My
brother-in-law is part owner of a fish restaurant. Don’t think “Legal Seafoods”. He’s got freshwater, river-fish, served on a
plate with tons of spicy toppings and lots of little bones. I associate all that spicy, ma-la taste to the Sichuan, but my
brother in law is from Shandong. He and
his Binzhou mates have put this operation together.
We roll up to a mall in the nearby exburb of WangJing. There are dozens of restaurants all around,
each with flashing lights, glaring menus.
I wouldn’t normally think of a restaurant as a smart business bet in
China. Restaurants are manifestly popular. Young
Chinese love to go out and spend money on food.
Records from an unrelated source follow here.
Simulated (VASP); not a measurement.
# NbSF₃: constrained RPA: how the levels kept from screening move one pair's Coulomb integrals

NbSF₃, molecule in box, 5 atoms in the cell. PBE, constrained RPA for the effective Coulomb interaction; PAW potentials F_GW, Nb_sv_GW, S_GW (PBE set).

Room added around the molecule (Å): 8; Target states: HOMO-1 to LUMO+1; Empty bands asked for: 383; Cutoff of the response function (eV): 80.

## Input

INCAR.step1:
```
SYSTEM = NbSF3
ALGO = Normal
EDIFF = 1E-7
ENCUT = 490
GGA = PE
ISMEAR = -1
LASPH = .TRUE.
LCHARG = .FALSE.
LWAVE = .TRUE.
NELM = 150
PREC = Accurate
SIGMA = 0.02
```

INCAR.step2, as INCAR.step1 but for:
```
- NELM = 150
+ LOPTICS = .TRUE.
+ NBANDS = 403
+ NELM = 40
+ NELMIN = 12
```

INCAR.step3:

There are apparently next to no barriers to entry though, with everybody
in China seemingly capable of making Chinese food. Why would anyone want to go to your place, in
particular, amidst all this neon?
We are shown to our table by a nice young lass who leads us
through the floor. The place is
packed. We are taken to a small little bao jian room, where everyone has been
waiting for us with the spread on the table.
We pile in, exchange greetings and begin to sample the delicacies that are all laid
out. Everything is spicy. Fortunately
there is a large decanter of dry red wine at the ready. And after a moment, the fish arrives, on a
large raised platter. It’s dark in the
room, but the presentation is appetizing and the taste . . . is lovely.
My older daughter is a vegetarian. My brother in law graciously suggested that
it wouldn’t be a problem, as she could have fish soup, instead. She picked at the spicy snacks and the fried
bread. But mostly it was all about the
fish. If I had opened a restaurant, I
would have figured that having lots of things to suit lots of tastes was
best. But what do I know? He’s got a fish restaurant, serving nothing
but tasty, boney, river fish, and it's stuffed to the gills.
Bring the spicey river fish to New York.